Review – Moon Over Soho by Ben Aaronovitch

Hi,

Right after finishing Rivers of London, I had to continue with book number two in Ben Aaronovitch‘ Peter Grant series, Moon Over Soho. And here is what I think about it.

Moon Over Soho
Image provided by Orion Publishing Group¹
Synopsis quoted from Orion Publishing Group¹:

I was my dad’s vinyl-wallah: I changed his records while he lounged around drinking tea, and that’s how I know my Argo from my Tempo. And it’s why, when Dr Walid called me to the morgue to listen to a corpse, I recognised the tune it was playing. Something violently supernatural had happened to the victim, strong enough to leave its imprint like a wax cylinder recording. Cyrus Wilkinson, part-time jazz saxophonist and full-time accountant, had apparently dropped dead of a heart attack just after finishing a gig in a Soho jazz club. He wasn’t the first.
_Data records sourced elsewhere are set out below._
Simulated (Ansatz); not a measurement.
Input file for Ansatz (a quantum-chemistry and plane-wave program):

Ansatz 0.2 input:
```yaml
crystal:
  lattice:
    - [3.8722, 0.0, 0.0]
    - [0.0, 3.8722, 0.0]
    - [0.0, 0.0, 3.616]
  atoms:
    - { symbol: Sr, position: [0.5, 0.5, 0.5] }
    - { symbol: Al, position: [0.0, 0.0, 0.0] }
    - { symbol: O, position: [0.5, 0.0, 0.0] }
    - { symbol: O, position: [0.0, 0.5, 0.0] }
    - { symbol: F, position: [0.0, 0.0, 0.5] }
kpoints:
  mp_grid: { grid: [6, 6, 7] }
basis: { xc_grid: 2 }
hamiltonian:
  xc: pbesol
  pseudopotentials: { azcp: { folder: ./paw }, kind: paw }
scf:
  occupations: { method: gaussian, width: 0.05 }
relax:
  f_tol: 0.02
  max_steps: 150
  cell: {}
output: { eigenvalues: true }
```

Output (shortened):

No one was going to let me exhume corpses to see if they were playing my tune, so it was back to old-fashioned legwork, starting in Soho, the heart of the scene. I didn’t trust the lovely Simone, Cyrus’ ex-lover, professional jazz kitten and as inviting as a Rubens’ portrait, but I needed her help: there were monsters stalking Soho, creatures feeding off that special gift that separates the great musician from someone who can raise a decent tune. What they take is beauty. What they leave behind is sickness, failure and broken lives.

And as I hunted them, my investigation got tangled up in another story: a brilliant trumpet player, Richard ‘Lord’ Grant – my father – who managed to destroy his own career, twice. That’s the thing about policing: most of the time you’re doing it to maintain public order. Occasionally you’re doing it for justice. And maybe once in a career, you’re doing it for revenge.

My Thoughts:

In Moon Over Soho, we’re back in present-day London and author Ben Aaronovitch still helps us to create vivid images of the book’s setting in our minds. However, the history and architecture that impressed me in Rivers of London now fade into the background.

My favorite character shares this fate. In Moon Over Soho, Inspector Nightingale is a secondary character like many others in the book. Most of the time, he stands on the sidelines and doesn’t even watch what’s going on around the main character Peter Grant, who slowly turns into a testosterone-driven guy, unable to think clearly.

The plot of Moon Over Soho is quite engaging with an unhurried pace. The book picks up right where Rivers of London left off and it doesn’t flood you with information that you already have if you’ve read Rivers. If you aren’t that big a fan of Inspector Nightingale and historical facts, I’m sure this book will please you. For me, these two are important elements that make the series worthwhile. Moon Over Soho is a solid read, but cannot live up to Rivers of London.